The adage is that, "In theory, theory and practice are the same. In practice, they're not." I would like to hear stories that prove this true. I have one.
In the late 80's I was working for a company that made stuff for government agencies. We built a lot of the stuff from the PCB's up. We liked ethernet, but it was still expensive to build, test, and integrate, and most facilities were not ready to use it extensively, so most of our devices communicated over serial links using opto-isolated current loop or differential interfaces for noise immunity. We were having a lot of trouble with equipment failing in a facility not too far from Chicago. We assumed that it was a software problem because if you powered the equipment down, then back up, it would operate normally again. Failures were often noticed at shift change (24-hour facilities, with on-site maintenance and tracking of failures and recoveries; we had a contractual obligation to meet a specific MTBF target).
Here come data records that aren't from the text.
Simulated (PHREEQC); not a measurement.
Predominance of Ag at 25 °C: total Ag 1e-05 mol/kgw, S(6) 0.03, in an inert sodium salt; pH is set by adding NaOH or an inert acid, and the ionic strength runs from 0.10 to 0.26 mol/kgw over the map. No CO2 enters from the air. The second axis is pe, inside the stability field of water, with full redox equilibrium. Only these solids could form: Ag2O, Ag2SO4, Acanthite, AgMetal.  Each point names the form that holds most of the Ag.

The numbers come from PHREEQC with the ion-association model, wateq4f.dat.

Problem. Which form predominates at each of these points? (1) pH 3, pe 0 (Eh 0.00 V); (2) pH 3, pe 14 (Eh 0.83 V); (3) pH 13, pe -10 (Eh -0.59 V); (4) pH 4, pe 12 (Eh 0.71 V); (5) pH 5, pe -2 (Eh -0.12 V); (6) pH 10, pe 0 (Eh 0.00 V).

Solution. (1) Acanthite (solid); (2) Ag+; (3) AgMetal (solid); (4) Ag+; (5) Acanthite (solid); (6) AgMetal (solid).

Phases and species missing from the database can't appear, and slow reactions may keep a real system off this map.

A small team was sent to the facility with me included. We were sent with a few tools including a Tektronix 1240 logic analyzer, in-circuit emulator for the microprocessor in the failing units, HP 4952A protocol analyzer, and a DEC minicomputer to run the cross-development toolchain for the target systems. Lab space was provided by the facility, with access to our units in the field as needed (we were provided with facility ID, and escorts as required).
We found a number of interesting problems that prove the old adage about theory and practice.
1. One of the developers on the project had removed power-up ROM and RAM tests because
"manufacturing test will catch them, and it will shorten the boot-up time". When we re-enabled these tests we found several units in the field that failed immediately. Some of the chips were not seated properly in their sockets (including bent pins) and had not been caught in test.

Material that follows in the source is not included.